UK Data Helps GBP Performance
The Pound exchange rate performed well again yesterday as markets reacted to some better-than-expected UK industrial output data. Beating estimates of 0.1%, the yearly industrial production figure for March came in at a six-month high of 0.7% thanks to a surprise uptick in oil and gas extraction. Manufacturing output also beat the market consensus with a print of 1.1% compared to forecasts of 1.0%. All in all the robust industrial data is not expected to bring about an upgrade to the first quarter’s GDP print of 0.3%, however, the National Institute of Economic and Social Research (NIESR) did announce that growth was likely to have accelerated to 0.4% during April.
Traders will be on the lookout today for any signs of hawkishness from the Bank of England’s latest quarterly inflation report. A potential uptick in UK wages or a downtick in British unemployment could also give Sterling a fresh lease of life on the currency market.

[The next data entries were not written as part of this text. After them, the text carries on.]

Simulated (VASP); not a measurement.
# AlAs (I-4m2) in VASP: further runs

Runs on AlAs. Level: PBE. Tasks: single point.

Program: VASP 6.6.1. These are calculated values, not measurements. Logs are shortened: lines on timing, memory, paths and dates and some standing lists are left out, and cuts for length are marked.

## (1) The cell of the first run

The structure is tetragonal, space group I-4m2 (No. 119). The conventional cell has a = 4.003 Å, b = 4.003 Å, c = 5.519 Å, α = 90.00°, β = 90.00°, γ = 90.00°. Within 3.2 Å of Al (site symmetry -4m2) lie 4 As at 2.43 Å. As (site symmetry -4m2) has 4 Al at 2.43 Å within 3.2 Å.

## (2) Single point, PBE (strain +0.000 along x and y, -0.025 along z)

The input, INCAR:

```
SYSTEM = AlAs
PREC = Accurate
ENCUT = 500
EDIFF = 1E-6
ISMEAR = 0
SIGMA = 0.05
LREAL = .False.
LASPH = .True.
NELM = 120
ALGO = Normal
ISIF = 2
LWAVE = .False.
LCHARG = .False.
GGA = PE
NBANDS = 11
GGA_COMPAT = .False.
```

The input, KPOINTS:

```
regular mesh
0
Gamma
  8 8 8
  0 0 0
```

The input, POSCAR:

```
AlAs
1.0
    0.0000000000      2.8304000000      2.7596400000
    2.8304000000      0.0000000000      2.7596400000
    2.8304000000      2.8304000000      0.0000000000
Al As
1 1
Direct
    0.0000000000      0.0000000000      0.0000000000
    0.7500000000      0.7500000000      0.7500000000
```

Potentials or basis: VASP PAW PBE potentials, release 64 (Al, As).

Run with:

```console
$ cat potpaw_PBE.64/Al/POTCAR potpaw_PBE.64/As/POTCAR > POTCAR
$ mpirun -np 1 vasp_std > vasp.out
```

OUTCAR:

Sterling retained a strong exchange rate against the Euro yesterday, buoyed by sanguine UK industrial output numbers and fears in Europe that Greece is rapidly approaching the bottom of the barrel in terms of public finances.
Traders were encouraged on Monday when the Hellenic nation announced that it had completed a €750 million payment to the IMF, but encouragement turned to dismay when it emerged that the payment had been made with funds from Greece’s emergency holding account at the IMF itself. This was seen as a clear sign that the Hellenic nation will need to agree upon a deal sharpish if it is to avoid an unprecedented exit from the Eurozone.
Data wise, the single currency could receive a boost this morning if Eurozone growth prints at 0.4% as expected for the first quarter, as this would mark a stronger score than both Britain (0.3%) and the US (0.05%).
US Dollar
Yesterday morning’s better-than-anticipated industrial production report was the catalyst for another surge in support for Sterling against the US Dollar yesterday. The Pound climbed two cents against the ‘Greenback’ during the day to strike a fresh 2015 high ahead of today’s key inflation report from the Bank of England.
Sterling bulls will be looking for hints that some policymakers are ready to start raising interest rates in the UK in the foreseeable future. But with GBP/USD five cents higher than it was last Thursday, there is considerable scope for a rebound lower if markets are disappointed by the BoE statement. Indeed, profit taking could easily hit ‘Cable’ tomorrow even if the British labour market figures and inflation report are only considered mildly, not massively, encouraging.
Canadian Dollar
The Pound to Canadian Dollar exchange rate rallied initially yesterday on the upbeat UK manufacturing report but demand for the ‘Loonie’ surged later on in the day when OPEC announced that demand for oil was likely to be higher than initially anticipated this year. The OPEC statement sent crude higher by around 2.5% and this bolstered the appeal of the commodity-sensitive ‘Loonie’.
Australian Dollar
Sterling remained fairly flat against the Australian Dollar yesterday, close to a two-month high, as markets reacted to comments from Australian Treasurer Joe Hockey suggesting that the budget deficit will be lower-than-expected this year. The encouraging remarks helped the ‘Aussie’ avoid further losses against the surging Pound.
New Zealand Dollar
Worries that the Reserve Bank of New Zealand could be on the verge of a mini rate-cutting cycle and hopes that the Bank of England could start raising rates sooner-than-anticipated sent the Pound higher by around two cents to a fresh four-year high against the New Zealand Dollar yesterday.